Sunday, November 14, 2010

Paintings and Dancing

November 5
Tonight Emily and I went to the Smithsonian exhibit at the Lightcatcher Museum: “1934: A New Deal for Artists.” Artists were commissioned during the depression to show America. Some uppity eyes have seen these same paintings because FDR hung thirty-two of these in the White House.

One of the most striking paintings was of a young African-American girl staring into the viewer’s eye as she sat in front of a red checked tablecloth, her dress casually pulled up showing the garters on her stockings. Her dress like one I’ve seen in pictures of my mother, and Shirley Temple, at that age in the 1930s, light green with tucks draped from the shoulder and a white collar trimmed in lace. I didn’t realize girls so young wore garters.
There were stylistic pictures of industry, especially of factories and changing cities. New buildings tall and gleaming towered about older buildings, showing the painter’s pride in the building progress that was happening during the times. The paintings show people in similar circumstances of today, men trudging off to work in jobs they aren’t accustomed to doing. Long lines at food banks.
Often the paintings represent pride in what is being built. But when I pass all the empty buildings on Cornwall, Sunset Square, it doesn’t look like we need new buildings. I believe we need to rethink, re-imagine our cities. At least during the depression the cities were walkable and cars hadn’t taken over. We hadn’t polluted our oceans. It’s hard for me to believe that I live in a time where libraries and schools, the park service, don’t have the funding they need. Although I believe my daughter is getting a good education, probably better than what she would have gotten in the 1930s, I worry about her future. I find it alarming that voters voted to cut back government revenue, that the mad cries of the tea party want to cut back government services. Who will pay for the safety net?

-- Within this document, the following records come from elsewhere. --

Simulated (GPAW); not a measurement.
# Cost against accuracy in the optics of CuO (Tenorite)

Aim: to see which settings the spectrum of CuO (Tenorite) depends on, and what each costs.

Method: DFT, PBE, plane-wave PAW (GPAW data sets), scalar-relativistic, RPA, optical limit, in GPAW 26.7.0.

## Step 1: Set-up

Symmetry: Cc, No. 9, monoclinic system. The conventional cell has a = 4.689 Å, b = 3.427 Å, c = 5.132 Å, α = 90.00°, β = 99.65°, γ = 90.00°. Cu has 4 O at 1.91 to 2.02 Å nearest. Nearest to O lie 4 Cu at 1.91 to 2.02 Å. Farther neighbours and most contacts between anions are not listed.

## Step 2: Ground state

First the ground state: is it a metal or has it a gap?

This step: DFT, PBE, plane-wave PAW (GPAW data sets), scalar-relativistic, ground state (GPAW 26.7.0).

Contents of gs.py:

In one picture at the exhibit, the older red brick buildings were being torn down. Another painting was of a gleaming white underpass painted over a photograph, another of the Golden Gate Bridge under construction. Rich red brown hills looming in front of green fields, rustic mail boxes representing the new rural mail service.  A claustrophobic red brown painting of a man with a pneumatic drills under the ground in a gold mine, his chest sweaty from the hot, dirty work. A panther in a lush tropical forest, his black fur against a bright red flower in the deep green forest. Two monkeys in the jungle – representing the Brooklyn Zoo in New York. A group of people recording at a radio station, including an exceptionally pretty woman with manacled hair.  Many of the artists had similar bold, colorful styles, rolling shapes. A group of colorful ice skaters in snowy Central Park. In some paintings the dark, somber colors suggested the distress of the times, so similar to our own.

We dashed out of the exhibit after an hour to see “Five” the Bellingham Community Dance Theater production for its fifth year. The dancers from the production I’d been in, “In the Context of Life,” were dancing. The dancing was sensational. The dances ranged from light hearted to intense to funny to fascinating. The women’s bodies moving gracefully, angularly; they moved on the floor, over each other, flying through the air into each other’s arms, over, under around each other weaving in and out like poetry. Either I haven’t seen any modern dance before that was to my taste or my taste has changed to enjoy watching modern dance. Emily enjoyed it as well.

At intermission a woman who had seen “In the Context of Life” told me my piece was her favorite, that I was beautiful and she loved it ! Imagine that. I thought my piece a bit drab compared to the others. I exclaimed my astonishment to Emily when we got back to our seat and she leaned over and kissed me and told me that I w as beautiful. It was a magical moment that stilled the world for me.

It is two different experiences watching a dance and being in one. How I felt about being in the dance varied from night to night. The experience subtly changed me into being more who I want to be. Pam told me all the hard throwing herself on the floor has taken a toll on her body so she was only in one fanciful piece with Angela. They wore black wigs and black and white dresses, twins from different mothers. Vanessa, who was so saucy and playful in the community dance, was intense and athletic. If I hadn’t spent so much time watching her in the other dances, I wouldn’t have recognized her. Ella seemed the most like I’d seen her in the pieces of “In the Context of Life.” The evening uplifted me.